GET ready for the Holden Camaro – a rebadged version of the Chevrolet Camaro that will effectively be a V8-powered replacement for the Monaro, one of Australia’s most iconic nameplates.
Holden has confirmed it will sell a V8-powered sports car in Australia as Commodore production winds down in 2017.
Speaking at the 2015 Detroit motor show, the vice-president of General Motors’ Asian-based Consolidated International Operations, Stefan Jacoby, confirmed a high-performance model would step in once the V8-powered Commodores were discontinued in 2017.
“We will bring a Holden sports car in the … near future,” said Jacoby. “It will be something which truly fulfils the requirements of a true Holden sports car.”
When asked if the car would be powered by a V8, Jacoby said: “Most likely, yes”.
Given the high price and low volumes of the Corvette – a car that has a tightly packaged engine that is extremely difficult to switch to right-hand drive – the Camaro muscle car is the most likely option.
The next-generation Camaro is due in 2016 internationally and likely to be produced for a global market with the steering wheel on the right-hand side.

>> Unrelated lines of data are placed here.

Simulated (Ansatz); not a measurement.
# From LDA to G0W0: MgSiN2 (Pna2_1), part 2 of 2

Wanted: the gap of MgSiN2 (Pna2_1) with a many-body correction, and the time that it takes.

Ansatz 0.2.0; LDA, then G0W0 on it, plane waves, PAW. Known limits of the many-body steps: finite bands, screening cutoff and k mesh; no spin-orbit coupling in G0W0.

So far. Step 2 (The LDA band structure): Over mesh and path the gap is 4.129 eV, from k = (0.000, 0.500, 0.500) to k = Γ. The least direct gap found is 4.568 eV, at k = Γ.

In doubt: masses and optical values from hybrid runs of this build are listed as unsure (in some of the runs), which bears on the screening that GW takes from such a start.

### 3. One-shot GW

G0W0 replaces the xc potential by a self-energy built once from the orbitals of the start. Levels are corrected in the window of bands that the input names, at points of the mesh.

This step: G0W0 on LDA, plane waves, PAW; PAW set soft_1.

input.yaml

The 2017 Holden Monaro – sorry, Camaro – would sell alongside its long-running rival, the Ford Mustang, which will be offered in Australia from late 2015 with four-cylinder turbo and V8 engines.
The big question is whether Holden will badge the Camaro as a Monaro.
When asked about the future Holden sports car, Jacoby initially said it could revive the Monaro nameplate.
But, cryptically, he later said it would not signal the return of the Monaro.
Either way, there’s little doubt some buyers will see it as the spiritual successor to the legendary two-door Commodore that has not been available for almost a decade.
Jacoby even suggested the new Holden sports car would likely receive Australian design and/or engineering input.
“I think it was a wise decision to maintain our Lang Lang proving ground,” he said.
As for timing, Jacoby said it will most likely arrive after Commodore production ends, which is slated for 2017.